Come to the Quad at 12:30 on Wednesday this week. It’s the VUWSA Initial General meeting. This is one of the two constitutional meetings we are supposed to have every year. Here we do fun stuff, like change our constitution and debate what should and shouldn’t be VUWSA policy. Constitutional amendments had to be in 2 weeks ago, and we have about half a dozen for this IGM. Also this is where we elect our faculty delegates for Humanities, Commerce and Science Faculty boards, and also elect our student reps for Academic Board and committee. As one of our two positions on publications committee remained vacant last year we’ll be also electing our second student rep on this committee (the other student rep is Nicholas O’Kane).

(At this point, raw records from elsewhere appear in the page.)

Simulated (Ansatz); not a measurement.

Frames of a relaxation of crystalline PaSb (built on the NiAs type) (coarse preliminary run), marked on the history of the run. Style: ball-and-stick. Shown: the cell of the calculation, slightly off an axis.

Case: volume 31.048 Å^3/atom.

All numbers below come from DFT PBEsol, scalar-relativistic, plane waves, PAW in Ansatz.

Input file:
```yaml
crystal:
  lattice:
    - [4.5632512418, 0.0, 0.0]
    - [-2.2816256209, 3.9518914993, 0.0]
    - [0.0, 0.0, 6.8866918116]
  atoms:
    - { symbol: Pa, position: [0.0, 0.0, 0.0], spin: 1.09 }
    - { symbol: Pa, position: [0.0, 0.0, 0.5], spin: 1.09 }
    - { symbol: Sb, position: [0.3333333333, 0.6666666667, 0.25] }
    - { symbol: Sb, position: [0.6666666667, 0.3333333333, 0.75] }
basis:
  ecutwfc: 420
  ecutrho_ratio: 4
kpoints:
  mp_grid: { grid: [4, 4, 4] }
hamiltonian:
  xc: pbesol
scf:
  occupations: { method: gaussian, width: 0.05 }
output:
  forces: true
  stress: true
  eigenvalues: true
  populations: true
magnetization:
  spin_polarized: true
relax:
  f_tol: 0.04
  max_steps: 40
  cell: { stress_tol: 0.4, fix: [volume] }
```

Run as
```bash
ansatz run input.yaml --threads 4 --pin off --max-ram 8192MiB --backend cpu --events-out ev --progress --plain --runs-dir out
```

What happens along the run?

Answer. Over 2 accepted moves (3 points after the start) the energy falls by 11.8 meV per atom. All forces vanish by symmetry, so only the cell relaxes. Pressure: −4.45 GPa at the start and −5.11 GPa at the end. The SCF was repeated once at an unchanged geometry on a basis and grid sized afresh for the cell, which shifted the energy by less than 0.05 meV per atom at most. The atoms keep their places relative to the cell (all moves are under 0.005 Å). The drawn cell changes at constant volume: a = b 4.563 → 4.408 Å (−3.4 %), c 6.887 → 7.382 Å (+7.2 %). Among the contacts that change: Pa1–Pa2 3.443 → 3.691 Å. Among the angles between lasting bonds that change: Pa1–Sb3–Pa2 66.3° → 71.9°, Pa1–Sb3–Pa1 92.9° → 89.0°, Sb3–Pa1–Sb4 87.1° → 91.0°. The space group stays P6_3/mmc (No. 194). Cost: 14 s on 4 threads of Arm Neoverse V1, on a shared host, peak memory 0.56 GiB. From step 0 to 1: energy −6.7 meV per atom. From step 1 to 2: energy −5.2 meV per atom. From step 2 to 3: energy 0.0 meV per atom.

Three years ago the IGM held on March 19th 2003 was a historic day in VUWSA history. Two days before President George W Bush declared war on Iraq the VUWSA Initial General Meeting (IGM) of VUWSA voted overwhelmingly in favour of the below 3 motions:
1. That VUWSA oppose any military action against the people of Iraq
2. That VUWSA calls on the New Zealand Government to actively oppose the war, and withdraw the frigate Te Mana from the Gulf
3. That VUWSA supports Peace Action Wellington in campaigning against the war
A couple of weeks earlier students marched from the Quad to Parliament and were joined at parliament by more protesters (many also students) to demonstrate outside the formal luncheon. This lunch was hosted by Clark and her Labour government for visiting Australian Prime Minister John Howard – whose government were sending troops to Iraq to support the war effort. This protest was where the now historic flag burning by Paul Hopkinson took place. Accompanying him was student Dougal McNeil who burned the Australian Flag. Also arrested that day was former Vic student Jared Philips who attempted to throw his lunch at John Howard’s car, just missing it due to incorrectly weighting said lunch.
The anti-war movement at the start of 2003 was probably the most significant political movement in Wellington – and internationally – so far this century. About seven thousand people turned up to marches on February 15th and March 22nd. Peace Action Wellington (PAW) became a very radicalised and strong political force at the time of this anti-war struggle. Having come from pretty placid and not terribly effective beginnings, PAW helped politicise a whole groups of people – many of whom went on to become active, in student politics or other similar political activity. Wellington’s anti-war group become the most active in New Zealand with Wellington getting similar numbers at protests to Auckland and much more than in Christchurch (a city of similar size). PAW took a stronger line on the NZ government, who while claiming not to support the invasion had sent a frigate to the Gulf to support the US and British troops in the region.
The politicising effect of the anti war movement on VUWSA was considerable. We had a core group of people involved who became active in many other campaigns. The main example for campus was the 2003 fee setting campaign where we occupied the Hunter Building three times in one week. That same year we started up the Student Representative Council (SRC) meetings, which that year usually got quorum. Whether people were for or against the war, it got people debating political issues and thinking more critically about the world they lived in.
A year later, Peace Action Wellington and the anti-war movement in Wellington had pretty much died off. This was partially due to external factors like the so-called fall of Baghdad, and the end of the initial stage of the war. In early 2003 activists were trying to stop the war and the occupation, by 2004 the occupation had happened so people felt less empowered. But there were also factors within the anti-war movement in Wellington which affected the movement. Many of the activists in PAW also became active in other causes such as the homeless by-law, the GE movement, animal rights and lots of other worthy causes. Inevitably this caused burn out. But also it lead to a change in focus from an outward one of trying to get people in, to an inward looking one, where activists end up only talking to each other and not the wider public. It’s easy to do this in any political work, especially when a core group work together for awhile. Also quite silly stuff began to happen. One meeting it was declared that all PAW events had to be vegan, causing an uproar as many felt this wasn’t being inclusive.
Overall the contribution of PAW and the anti war movement was a positive one I feel. The problems and lessons learnt in the 2002 – 2004 anti-war movement were similar to that found in many other political movement, including student politics. It’s important to know both the good and bad of what happened for future political movements, and campaigns.
I guess the point I’m making is that turning up to things like this weeks’ IGM can make a real difference. Come along and get involved.